Wednesday, August 20, 2014

Marked

I'm having trouble writing about Ferguson and the death by cop of Michael Brown, an unarmed young black man who was jaywalking. I am having trouble immersing myself in the details enough to write about them, because the whole thing is so distressing and commonplace that I can't even take it all in. At this moment, Ferguson, Missouri is burning, and journalists have been told at police gunpoint to stay behind a taped off area. There are tanks in the street and more people have been shot, at least one of them killed, and dogs and tear gas have been unleashed. The whole thing is a tinder box that has blown the fuck up.

I'm incensed that CNN reported this morning that Darren Wilson, the white cop who shot the black kid, is said to be "a good guy" by his friends, meanwhile the Ferguson police force is trying to paint the victim as a career criminal who might have reached across a grocery store counter and took something. The store video's not really clear and it's irrelevant anyway. The cop didn't know anything about that when he pumped six bullets into 18-year-old Michael Brown, two in the head, as the kid stood with his hands in the air begging him not to shoot, according to witnesses. The kid was two days away from starting college. I'm sure his friends thought he was "a good guy," too.

Check out this piece from Huffpo comparing how news headlines describe white killers compared to black victims. Here's an example:


What are they really saying? That unarmed Trayvon Martin deserved to be shot and killed while walking home from the store because he'd been suspended three times from school? And here's another more recent example:


The black man in the second headline, by the way, was a shopper in a Beavercreek, Ohio Wal-Mart who was holding a BB gun on sale by the store. John Crawford III had taken the air rifle from the shelf when he was accosted by police and fatally shot. Despite rallies calling for the release of the store video, police have refused to allow it to be viewed.
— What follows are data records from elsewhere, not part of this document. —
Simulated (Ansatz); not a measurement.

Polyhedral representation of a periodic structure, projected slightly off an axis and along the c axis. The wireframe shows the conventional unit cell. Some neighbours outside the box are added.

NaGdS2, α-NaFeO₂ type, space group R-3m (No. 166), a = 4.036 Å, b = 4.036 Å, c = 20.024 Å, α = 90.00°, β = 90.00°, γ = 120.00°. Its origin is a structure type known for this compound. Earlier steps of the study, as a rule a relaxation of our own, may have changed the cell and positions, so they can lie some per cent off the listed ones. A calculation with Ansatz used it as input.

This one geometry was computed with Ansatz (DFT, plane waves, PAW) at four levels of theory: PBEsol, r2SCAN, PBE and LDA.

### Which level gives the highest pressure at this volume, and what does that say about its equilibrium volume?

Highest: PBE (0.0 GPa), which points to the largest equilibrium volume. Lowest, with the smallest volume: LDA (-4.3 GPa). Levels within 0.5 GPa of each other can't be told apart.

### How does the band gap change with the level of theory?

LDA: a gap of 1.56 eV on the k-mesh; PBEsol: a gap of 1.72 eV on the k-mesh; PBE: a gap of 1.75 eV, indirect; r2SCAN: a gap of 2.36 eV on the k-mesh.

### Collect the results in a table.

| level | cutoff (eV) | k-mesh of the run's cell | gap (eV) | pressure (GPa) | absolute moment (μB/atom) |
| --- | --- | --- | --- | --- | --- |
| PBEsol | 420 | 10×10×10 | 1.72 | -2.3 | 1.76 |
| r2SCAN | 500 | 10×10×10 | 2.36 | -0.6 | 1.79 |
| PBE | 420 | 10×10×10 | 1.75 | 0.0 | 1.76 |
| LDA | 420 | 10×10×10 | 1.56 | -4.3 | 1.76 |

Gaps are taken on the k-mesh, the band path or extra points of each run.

I'll leave you with this quote from James Baldwin because he manages to say everything there is to be said today even though he wrote these words decades ago. Has so little changed?

“It began to seem that one would have to hold in the mind forever two ideas which seemed to be in opposition. The first idea was acceptance, the acceptance, totally without rancor, of life as it is, and men as they are: in the light of this idea, it goes without saying that injustice is a commonplace. But this did not mean that one could be complacent, for the second idea was of equal power: that one must never, in one's own life, accept these injustices as commonplace but must fight them with all one's strength. This fight begins, however, in the heart and it now had been laid to my charge to keep my own heart free of hatred and despair. This intimation made my heart heavy...”

—James Baldwin, Notes of a Native Son


12 comments:

  1. One step forward, ten million steps back.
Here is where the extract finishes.